For a while there things had gone quiet on the whole loot box controversy front. The second half of 2018 was a battleground for those sitting on the 2 sides of the argument, with news articles filling Twitter feeds about the pros and cons of different forms of gaming prize crates. The big question was and still is, are loot boxes gambling?

In September last year Belgian authorities decided that loot boxes are a form of gambling, well sort of. They joined their Dutch counterparts, calling for a ban on the purchase of virtual currencies that could be used to buy up loot boxes. This means that the boxes still exist, it is just that in Belgium and the Netherlands you have to earn them through game play and virtual graft.

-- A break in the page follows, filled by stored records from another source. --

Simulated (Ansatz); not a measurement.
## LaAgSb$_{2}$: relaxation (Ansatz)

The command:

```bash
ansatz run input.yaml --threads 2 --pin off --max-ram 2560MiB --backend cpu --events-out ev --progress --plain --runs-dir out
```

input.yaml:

This means that in Belgium you can no longer pay to gain an advantage in the highly competitive world of Fifa Ultimate Team. For those who don’t know, Fifa release new player packs each week based on real life footballing performances. These come out on a Wednesday and then a scramble ensues to grab the best players before the weekend’s tournaments begin. Essentially, Belgian players will now find themselves at a disadvantage in these tournaments.

EA had originally stated that they would not comply with the new laws but appear to have finally conceded defeat over the matter. In response to the new rules that will come into place at the end of the month EA have released the following statement:

“In addition to providing players options in how they play, we include pack probabilities in our games for the transparency players want to make informed content choices. While we are taking this action, we do not agree with Belgian authorities’ interpretation of the law, and we will continue to seek more clarity on the matter as we go forward. The impact of this change to FIFA Ultimate Team in Belgium is not material to our financial performance.”

For anyone who thought that the controversy surrounding loot boxes had disappeared be prepared for fresh debates throughout 2019, as steps increase to protect young people from gambling.

The question now is how many other countries will follow in Belgian footsteps?